Everything you’ve learned goes out the window. You throw your hands up to protect your face…and that’s normally about it. Unless the guy you’re fighting knows how to fight as well, it’s always going to be a total chaos of flying fists, shoving and spinning around.

So, training in combat – for me – is not about actually being prepared to fight. So what is it about? Why push yourself to the point of agony and sickness? Why drill and train until your legs ache and your shoulders throb? Why spend hours of your life teaching yourself a skill that you’ll never, ever use in the real world?

For me, it’s a mental thing.

Whilst fighting, you are blissfully and entirely overwhelmed by the action. You can’t help but be. When you are under attack – and fighting back – every part of your being is focused on repelling that attack, on gaining an advantage and on overcoming what you are, at that very moment, subject to.

It’s not arbitrary, either. If you don’t pay attention, if you don’t concentrate and if you don’t fight back with every ounce of your strength – it hurts. You get tripped, punched or slammed and it isn’t pleasant. After a good session, you’ll hurt for a couple of days. After a bad one, you might not be back for a couple of weeks…

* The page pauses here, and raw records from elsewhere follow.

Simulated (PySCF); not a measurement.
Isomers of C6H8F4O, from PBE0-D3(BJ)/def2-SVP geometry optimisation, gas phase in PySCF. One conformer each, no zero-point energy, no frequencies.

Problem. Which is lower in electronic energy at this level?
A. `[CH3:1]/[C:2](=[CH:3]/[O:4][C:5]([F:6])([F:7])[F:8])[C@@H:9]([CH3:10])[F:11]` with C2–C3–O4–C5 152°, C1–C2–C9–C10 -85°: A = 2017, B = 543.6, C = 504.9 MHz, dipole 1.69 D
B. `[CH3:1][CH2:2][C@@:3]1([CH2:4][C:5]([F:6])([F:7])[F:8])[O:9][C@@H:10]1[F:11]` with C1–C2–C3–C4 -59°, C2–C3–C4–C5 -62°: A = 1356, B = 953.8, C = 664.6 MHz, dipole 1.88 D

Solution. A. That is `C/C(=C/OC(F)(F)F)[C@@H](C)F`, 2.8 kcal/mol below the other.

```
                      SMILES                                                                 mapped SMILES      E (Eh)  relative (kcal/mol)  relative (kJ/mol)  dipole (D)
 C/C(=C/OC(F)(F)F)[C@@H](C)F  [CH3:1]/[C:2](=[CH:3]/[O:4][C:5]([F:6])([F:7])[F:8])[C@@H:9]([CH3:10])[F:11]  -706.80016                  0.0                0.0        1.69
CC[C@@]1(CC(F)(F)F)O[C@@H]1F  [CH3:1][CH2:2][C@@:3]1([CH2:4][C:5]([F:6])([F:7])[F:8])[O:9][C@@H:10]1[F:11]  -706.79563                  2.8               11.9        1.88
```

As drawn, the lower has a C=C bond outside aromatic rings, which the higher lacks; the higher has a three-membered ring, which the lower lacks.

A typical response to this statement is, “Why? Why would you put yourself through that?”. The easy answer to that is that I don’t.

I don’t go training to get punched or slammed – I go training to put myself into a situation where I might get punched or slammed…if I don’t push myself to my limit. If I don’t get it right, if I don’t try as hard as I can, I’m going to suffer for it.

Only when you put yourself in that position as a regular part of your life can you understand what it does to you, mentally. You learn – as a typical state of mind – to push yourself as hard as you can. When else in life do you get that feeling?

When else in life do you actually have to push yourself? Daily life is, at best, placid. It’s a series of non-events, each as meaningless and unimportant as the last. As a result, I find my general disposition becomes…half hearted. Semi-numb. A state of having no shits left to give about the pointlessness of day-to-day concerns.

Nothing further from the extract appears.